So let me get this straight,
"we tested out some XML frameworks and some of them broke". Good, this is nice to know. Now tell me which ones so I can see if I have a problem. Not telling? The CERN advisory has a very short list but if that is the full extent of what they found then its not much. @Fazal Majid says that expat has a problem - OK, that's interesting to me.
"broke things might run other people's code". True. Do any of these top pieces of software break like that or is this just a statement of general principle? I agree with the principle but not all broken software breaks in the same way.

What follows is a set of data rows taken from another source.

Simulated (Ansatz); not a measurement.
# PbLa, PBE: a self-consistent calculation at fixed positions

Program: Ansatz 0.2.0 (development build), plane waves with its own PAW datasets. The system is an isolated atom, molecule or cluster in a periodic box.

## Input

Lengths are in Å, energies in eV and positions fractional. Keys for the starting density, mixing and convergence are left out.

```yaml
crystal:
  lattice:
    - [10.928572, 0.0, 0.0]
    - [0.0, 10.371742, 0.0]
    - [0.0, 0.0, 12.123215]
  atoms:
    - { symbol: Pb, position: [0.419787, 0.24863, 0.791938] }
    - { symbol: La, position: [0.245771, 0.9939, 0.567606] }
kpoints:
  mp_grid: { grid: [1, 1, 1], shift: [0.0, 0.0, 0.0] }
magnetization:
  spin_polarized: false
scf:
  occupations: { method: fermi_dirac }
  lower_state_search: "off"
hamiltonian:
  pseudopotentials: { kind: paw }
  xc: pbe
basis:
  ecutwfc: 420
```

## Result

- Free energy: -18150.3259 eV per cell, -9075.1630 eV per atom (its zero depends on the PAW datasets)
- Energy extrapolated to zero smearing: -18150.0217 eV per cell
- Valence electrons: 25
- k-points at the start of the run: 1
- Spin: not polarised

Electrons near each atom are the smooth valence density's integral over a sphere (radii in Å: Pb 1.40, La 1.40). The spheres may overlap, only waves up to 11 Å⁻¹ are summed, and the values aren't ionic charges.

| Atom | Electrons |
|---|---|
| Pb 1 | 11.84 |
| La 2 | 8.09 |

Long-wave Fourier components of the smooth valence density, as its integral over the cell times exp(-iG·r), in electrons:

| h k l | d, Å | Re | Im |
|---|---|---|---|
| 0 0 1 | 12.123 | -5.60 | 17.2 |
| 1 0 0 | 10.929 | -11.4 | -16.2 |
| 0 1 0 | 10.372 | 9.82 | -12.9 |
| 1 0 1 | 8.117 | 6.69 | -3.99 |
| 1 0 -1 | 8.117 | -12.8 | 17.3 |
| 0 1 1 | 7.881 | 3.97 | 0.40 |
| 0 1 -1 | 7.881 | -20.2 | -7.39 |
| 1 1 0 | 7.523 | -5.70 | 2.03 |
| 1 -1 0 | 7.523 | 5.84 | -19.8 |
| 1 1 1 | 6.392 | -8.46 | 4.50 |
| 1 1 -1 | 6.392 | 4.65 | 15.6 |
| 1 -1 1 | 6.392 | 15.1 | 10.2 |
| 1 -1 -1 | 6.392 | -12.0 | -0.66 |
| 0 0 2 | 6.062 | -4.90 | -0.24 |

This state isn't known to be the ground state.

"here is a list of XML parsing software - we haven't tested most of it but it may all be broken". Or not. I'm having a little trouble with this logic. I want a list of what these guys have tested, not a wikipedia entry on XML.
"We have a piece of software that everyone should be using to test their libraries". OK, now I understand what this article is all about - its an advertisement.
In reality most XML parsing software is regularly tested with broken XML. I do it all the time without even trying. A typo here, a misplaced character there, some broken encoding, whatever. And what happens? I get a message telling me that my XML is broken. Just like it should. Now, if the application using the library is too stupid to realise that something is broken and chugs on regardless then bad things might happen, or if the application lets the library stop the program (very unusual in my experience) then we might have a denial of service attack against the application.
Many applications using XML do so with XML that is completely under control of the software or the local user so there isn't likely to be any direct threat. Its only the applications that process XML from untrusted sources that are at risk.
Maybe not everyone is doomed after all.